(Re)View of Mont Sainte Victoire

(Re)View of Mont Sainte Victoire takes an icon of landscape in modern art, Cézanne's Vue de la Montagne Sainte Victoire, and revisits it with a contemporary eye. Reworking a well-known image from art history engages a dialogue between the past and the present that emphasizes both the continuity and the rupture in the evolution of modern art.

At the base, there is a black and white analog photographic image reworked to accentuate the plastic elements of the photo, such as color and composition. This treatment, which flattens the colors and, therefore, the forms, makes the image more abstract and moves it away from a naturalistic representation of the landscape. The flat and artificial colors recall the aesthetics of "Pop Art" and the repetition of the images and their placement in a grid enter into a discourse on the reproducibility of the image and its objectification.

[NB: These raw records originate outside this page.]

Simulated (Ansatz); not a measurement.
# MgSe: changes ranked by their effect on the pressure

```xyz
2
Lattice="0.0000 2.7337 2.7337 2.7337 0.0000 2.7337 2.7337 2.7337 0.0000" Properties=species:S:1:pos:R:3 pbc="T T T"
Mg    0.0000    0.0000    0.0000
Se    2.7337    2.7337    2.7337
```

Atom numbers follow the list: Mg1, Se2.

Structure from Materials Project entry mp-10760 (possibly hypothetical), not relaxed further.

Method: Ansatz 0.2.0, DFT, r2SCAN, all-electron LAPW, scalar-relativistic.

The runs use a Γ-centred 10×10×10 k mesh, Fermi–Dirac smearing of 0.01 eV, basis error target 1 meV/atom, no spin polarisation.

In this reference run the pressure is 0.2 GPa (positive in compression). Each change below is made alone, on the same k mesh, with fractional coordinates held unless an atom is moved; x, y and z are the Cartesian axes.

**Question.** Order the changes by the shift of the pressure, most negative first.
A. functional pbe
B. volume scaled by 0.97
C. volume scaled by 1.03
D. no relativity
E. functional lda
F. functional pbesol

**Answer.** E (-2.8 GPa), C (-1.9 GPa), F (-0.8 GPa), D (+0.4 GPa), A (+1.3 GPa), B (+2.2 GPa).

It is not only the difference in the plastic treatment of the image of Mont Ste Victoire, but also the "view" of the mountain that puts these photos squarely in the present. The photos were taken from a moving vehicle, giving a sense of speed and movement. There are also signs of our modern times: highways, road signs, cars, overpasses, etc. In conclusion, the juxtaposition between the two landscapes shows not only the changes in the style and treatment of the subject, but also the changes in the landscape itself. This modernization of the environment, which evokes an air of nostalgia for a lost state of nature, reinforces this dialogue between the past and the present.